Tell us about your circularity work. How do you work?
—We started our circularity journey already back in the 1950s when we began to recycle production waste. In the early 2000s, we started to collect and recycle installation offcuts and from 2019, we’ve implemented take-back and recycling flows for post-consumer or old floorings, such as for our Carpet tiles.
— Today we have a take-back and recycling program called ReStart. It makes it possible for us to close the loop and recycle materials of not only carpets but also vinyl and linoleum, in most cases used for new floorings. We also provide the logistical solution and are collaborating with customers such as modular house builders, deconstruction companies, material inventory companies, and property owners to identify and find recyclable material, says Wennerstrand. She continues:
— We believe that a circular business model is the way forward. Develop circular supply chains to reduce the risk of resource scarcity, enabling a sustainable solution for our customers who are facing the same challenges about reducing their impact on the environment, and be a role model showing that circularity is possible. With the ever-increasing demand for sustainable products, we believe that companies in the future must have a sustainable mindset to be competitive. Circularity is not only about taking back and reusing material though, but also about developing new products that will be recyclable in the future. This is a key part of the development of new products. We’re evaluating the materials in detail, which is third-party reviewed — making sure the final product reflects our ambitions.
— Since 2019 we have had our own Recycling Centre for carpet tiles in the Netherlands. With our take back and recycling program, we take used backing and reform them into new EcoBase backing as well as the separated yarn PA6 Econyl which is recycled, regenerated, and reintegrated into new carpet tiles. This means that used yarn becomes new yarn and used backing new backing.
What’s been the most challenging when implementing circularity in your daily operations like this?
—One of our bigger challenges, still, is finding the material. Those who are our usual customers might not necessarily be those that we work with to find and collect material. We continue to learn more about who to involve and what their situation looks like as well as their demands. Everyone wants sustainable products with recycled material; however, all parts of the value chain need to collaborate to generate this recycled material.
— We can recognize our own carpet tiles that come back from the market, so we know which of our floors that are recyclable. We don’t have that information about other flooring manufacturers’ products but when material from other flooring companies is coming back to us, we can still identify the type of yarn that is used.
For any company in the lifestyle industries that’s new to working with circularity, where to start?

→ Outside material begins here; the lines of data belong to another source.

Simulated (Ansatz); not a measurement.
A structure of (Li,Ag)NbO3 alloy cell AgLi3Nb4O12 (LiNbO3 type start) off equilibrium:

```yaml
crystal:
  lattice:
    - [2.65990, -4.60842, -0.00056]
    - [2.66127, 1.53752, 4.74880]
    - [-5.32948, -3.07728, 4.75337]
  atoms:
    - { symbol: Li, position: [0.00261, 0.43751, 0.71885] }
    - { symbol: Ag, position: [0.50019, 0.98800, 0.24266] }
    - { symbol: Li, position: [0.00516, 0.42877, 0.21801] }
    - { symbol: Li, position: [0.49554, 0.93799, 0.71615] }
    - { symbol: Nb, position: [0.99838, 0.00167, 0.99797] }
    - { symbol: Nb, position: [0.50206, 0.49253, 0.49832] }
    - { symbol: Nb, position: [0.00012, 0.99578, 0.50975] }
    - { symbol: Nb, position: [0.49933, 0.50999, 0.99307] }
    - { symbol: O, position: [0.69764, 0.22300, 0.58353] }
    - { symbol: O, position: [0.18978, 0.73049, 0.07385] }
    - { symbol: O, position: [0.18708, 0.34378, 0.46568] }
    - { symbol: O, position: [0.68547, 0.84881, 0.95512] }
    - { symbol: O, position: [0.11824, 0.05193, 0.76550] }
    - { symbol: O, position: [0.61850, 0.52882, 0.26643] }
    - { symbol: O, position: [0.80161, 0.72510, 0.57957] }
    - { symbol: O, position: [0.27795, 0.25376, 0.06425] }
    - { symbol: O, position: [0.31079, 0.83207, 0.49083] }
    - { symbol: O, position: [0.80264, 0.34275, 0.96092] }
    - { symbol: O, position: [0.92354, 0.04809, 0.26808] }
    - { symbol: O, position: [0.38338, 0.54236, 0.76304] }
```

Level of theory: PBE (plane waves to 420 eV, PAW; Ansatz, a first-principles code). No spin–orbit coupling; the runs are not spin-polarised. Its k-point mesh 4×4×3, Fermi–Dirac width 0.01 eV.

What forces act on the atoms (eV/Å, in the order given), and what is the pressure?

—Be transparent with your customers about the extent of what is recyclable. For something to be recyclable, it first has to be collected in some way, which requires a logistical solution, and then, secondly, recycled into raw material. A good start is to do pilots and figure out a good logistical solution before officially launching it. A recycling system which is difficult to use will not be successful. Identify your customer who will benefit from your circularity efforts, identify the waste management supply chain, who would sort your material, who would identify your material, who would collect it, says Wennerstrand.
We hear a lot about the coming EU legislation from the EU, have you adapted to that yet?
—It is something that is being monitored by our colleagues in the HQ in France. Repairability, product passports, certifications and similar topics are something we’re continuously working with. We’re prepared for many of the topics by working with, for instance, the climate impact of our products, healthy and sustainable raw materials, and social sustainability.
How will you continue your work with circularity onwards?
—Continue to work on our products that aren’t recyclable today such as changing the composition or developing ways to recycle them and finding new collaborations to identify recyclable material. Today we are investigating the opportunities with different ways of re-using our products. As an example, in our new DESSO x RENS line, we are using rejected carpet tiles, and re-design them into new carpet tiles, says Wennerstand. She adds:
— Collaborations are key to developing circular supply chains. As an example, for our carpet tiles, we have a collaboration with Aquafil. The customer of the product is also a contributor, their effort in recycling the products enables the rest of the supply chain to work in a sustainable way and deliver new products made of sustainable material.